POLL: Whats your optimal book length?

How long (as in pages) do you like the books you read to be? Do you pefer short and to the point, or a very long adventure?
This is single books, not how many book in a series

I prefer books between 200-300 pages, less time for the other to monologue or forget the plot entirely.

Long enough to tell the story the author wanted to tell. I’ve read books that were far too short and far too long, regardless of the page count.

Getting hung up on the page count is something modern book packagers do… putting generic marketing ahead of actual quality. My understanding is that’s why the third Hunger Games novel is so bad… she had to fit the expanding story into a contractually set length. Packaging the set for the marketing plan took precedence over story matters.

I suppose your question could be limited to what each reader prefers, but I don’t think I’ve ever picked a book because it was some “right length” over the many other qualities. I wonder if any serious reader ever has?

I cannot even conceive of paying attention to page count. If it’s good, it might be too short at 1000 pages. Band and 200 pages might feel like 3000.

I buy hardbacks and, yes, I do pay attention to page counts. Why spend $21.99 for a 200-page book that I will finish in 2 hours?

Short books I buy used. Long books I’ll buy new. Sorry, but it’s the economics of the thing…

Buying them new or used or checking them out of the library is a different question. I don’t think the OP meant how long are the books that you buy. Unless I’m mistaken, he meant how long do you like to read?

I know a fellow American here in Bangkok who firmly believes any book that is more than 300 pages is worthless for no reason other than it is over 300 pages.

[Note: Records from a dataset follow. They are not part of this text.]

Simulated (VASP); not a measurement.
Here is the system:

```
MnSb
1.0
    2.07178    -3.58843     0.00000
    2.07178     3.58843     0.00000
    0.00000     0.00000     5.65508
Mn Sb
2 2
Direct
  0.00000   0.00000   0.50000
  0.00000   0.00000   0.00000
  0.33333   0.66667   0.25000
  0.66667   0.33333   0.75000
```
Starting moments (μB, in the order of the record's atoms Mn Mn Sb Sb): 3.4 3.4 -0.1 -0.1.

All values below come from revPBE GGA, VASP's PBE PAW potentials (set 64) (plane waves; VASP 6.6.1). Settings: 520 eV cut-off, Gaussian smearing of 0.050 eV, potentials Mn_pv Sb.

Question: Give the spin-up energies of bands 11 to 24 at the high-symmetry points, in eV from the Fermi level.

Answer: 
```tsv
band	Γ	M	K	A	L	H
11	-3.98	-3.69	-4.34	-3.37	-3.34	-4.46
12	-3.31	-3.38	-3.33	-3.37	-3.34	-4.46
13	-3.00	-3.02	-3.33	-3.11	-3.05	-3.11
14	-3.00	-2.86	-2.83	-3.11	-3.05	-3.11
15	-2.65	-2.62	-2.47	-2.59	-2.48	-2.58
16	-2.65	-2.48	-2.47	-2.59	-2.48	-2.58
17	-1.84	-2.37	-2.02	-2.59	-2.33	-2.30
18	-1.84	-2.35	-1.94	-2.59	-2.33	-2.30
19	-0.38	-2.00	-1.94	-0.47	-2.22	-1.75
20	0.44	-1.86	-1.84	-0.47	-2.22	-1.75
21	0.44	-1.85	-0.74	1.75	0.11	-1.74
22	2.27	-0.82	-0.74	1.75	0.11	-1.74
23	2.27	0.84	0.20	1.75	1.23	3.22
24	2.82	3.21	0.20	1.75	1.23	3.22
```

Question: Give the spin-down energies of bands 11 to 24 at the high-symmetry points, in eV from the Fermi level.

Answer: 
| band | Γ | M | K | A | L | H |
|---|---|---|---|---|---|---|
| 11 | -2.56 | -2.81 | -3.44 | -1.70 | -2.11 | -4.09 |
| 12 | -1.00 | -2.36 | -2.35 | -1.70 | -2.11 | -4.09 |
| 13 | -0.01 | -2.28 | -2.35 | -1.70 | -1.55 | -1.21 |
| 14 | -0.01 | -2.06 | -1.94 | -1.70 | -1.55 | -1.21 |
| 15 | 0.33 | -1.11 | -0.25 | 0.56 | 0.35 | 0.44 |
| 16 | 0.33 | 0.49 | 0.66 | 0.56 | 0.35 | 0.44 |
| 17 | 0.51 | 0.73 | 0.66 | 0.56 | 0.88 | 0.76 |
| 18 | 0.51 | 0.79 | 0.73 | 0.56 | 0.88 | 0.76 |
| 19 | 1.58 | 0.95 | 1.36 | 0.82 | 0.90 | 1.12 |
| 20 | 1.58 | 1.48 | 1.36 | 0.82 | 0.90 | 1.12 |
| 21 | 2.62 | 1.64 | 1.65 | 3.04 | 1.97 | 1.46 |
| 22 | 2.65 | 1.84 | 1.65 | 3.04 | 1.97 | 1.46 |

I don’t have a preferred length for a book. If it needs thousands of pages to tell the tale properly, so be it. If it makes the point in barely a hundred pages, that’s fine too. I love both Lord of the Rings and Lord of the Flies, even though they are probably ten to one in terms of page counts.

It is especially immaterial since as soon as I finish one book, I’m going to start the next one on my stack. It’s not like they have to fit into tidy little time slots!

As for the “bang for your buck” factor, I consider that trivial, since I get most of my books dirt cheap at the used book store, or download eBooks from free sites.

I tend to like shorter books, so I voted the first option, but optimal length, in general, for me is somewhere around 250 pages. Obviosuly, this is not a strict rule, but that seems to be where my preferences lay. I just generally prefer a good short story or novella to a full-blown novel. I have little patience for epic 1000 page tomes.

Agreed. I’ve read thousand-pagers that felt like page turners, the writer and story were so good. So long as it serves the narrative, I LOVE when I book “isn’t over yet.” Sad, even, when I approach the end and know I’ll never read this for the first time again.

If that sounds like a bias toward long books, it’s not. The book should be long enough to accomplish what the author intended. If he had no clear purpose, or if he loses sight of it, that will become evident whatever the length of the book.

250 to 300 is about right. I lose interest if the book drags on and on. Its hard to justify a mystery or war novel much longer.

If the story was exceptional then length doesn’t matter. But I can’t recall a long book that sustained that level of writing throughout. The “middle” part of many books gets slow and drawn out.

This.

I’ve finished plenty of 1000+ page books and wished for more. And plenty of shorter books don’t get finished if I don’t like them. There is no “optimal book length” for me.

I’m currently re-reading Clavell’s Shogun for the seventh of eighth time and when I reach the end on page 1210 I know that I’ll wish it were longer, just like every other time I read it.

Sufficient pages to fit all the words.